Malaysian stocks and bonds fell on Thursday, hit by concerns about the bird flu outbreak sweeping Asia and a change in stance by the US Federal Reserve indicating interest rates may rise sooner than expected.
Down more than one percent in morning trade, the 100-stock Composite Index narrowed its loss to close 0.33 percent lower at 817.11 points, helped by a rebound in shares of national power utility Tenaga.
But the bond market suffered a bigger hit, with short-dated papers losing between eight to 22 basis points, as investors unwound positions amassed in recent days.
Foreign investors had snapped up large amounts of Malaysian short-dated bonds after cashing out from regional equity markets because of the bird flu scare.
"All of a sudden, the negatives are piling up and investors can't ignore them," said Ngu Chie Kieng, research head at TA Securities.
Top lender Maybank and the country's largest phone firm Telekom pushed the main share index lower, together contributing more than a third of its loss.
Tenaga shares halted a two-day slide to end up 0.53 percent at 9.45 ringgit, boosted by optimism a US interest rate hike could strengthen the dollar and reduce the hit the firm has suffered on its yen loans. Tenaga reported an unexpected quarterly loss on Tuesday due mainly to huge forex losses on its Japanese borrowings.
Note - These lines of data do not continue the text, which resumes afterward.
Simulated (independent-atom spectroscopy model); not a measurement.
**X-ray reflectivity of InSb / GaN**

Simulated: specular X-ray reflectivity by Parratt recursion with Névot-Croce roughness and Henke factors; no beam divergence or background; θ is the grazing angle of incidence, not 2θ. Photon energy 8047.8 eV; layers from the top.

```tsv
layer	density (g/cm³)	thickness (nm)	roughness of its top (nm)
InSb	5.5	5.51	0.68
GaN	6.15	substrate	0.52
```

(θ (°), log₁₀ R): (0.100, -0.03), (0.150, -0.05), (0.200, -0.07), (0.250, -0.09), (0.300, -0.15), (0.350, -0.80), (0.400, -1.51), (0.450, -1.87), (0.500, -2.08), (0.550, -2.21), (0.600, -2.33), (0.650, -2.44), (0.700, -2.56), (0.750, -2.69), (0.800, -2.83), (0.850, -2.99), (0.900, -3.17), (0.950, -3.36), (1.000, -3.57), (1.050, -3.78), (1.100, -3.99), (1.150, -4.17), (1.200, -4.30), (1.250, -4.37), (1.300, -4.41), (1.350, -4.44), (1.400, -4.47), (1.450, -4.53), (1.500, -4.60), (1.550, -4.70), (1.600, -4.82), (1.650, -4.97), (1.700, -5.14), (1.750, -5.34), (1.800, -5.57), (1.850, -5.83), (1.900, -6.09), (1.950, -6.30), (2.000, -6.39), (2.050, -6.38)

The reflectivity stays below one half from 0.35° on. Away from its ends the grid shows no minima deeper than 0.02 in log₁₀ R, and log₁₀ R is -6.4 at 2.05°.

In Malaysia's bond market, Southeast Asia's largest, the three-year government bond jumped seven basis points to 3.23 by 0810 GMT, while one-year sovereign bill shot up 22 basis points to 2.55 percent.
The five-year government bond retraced early losses to trade flat at 3.90 percent.
The US central bank kept interest rates at 45-year lows on Wednesday, but dropped wording in its policy statement that previously said rates would stay low for a "considerable period".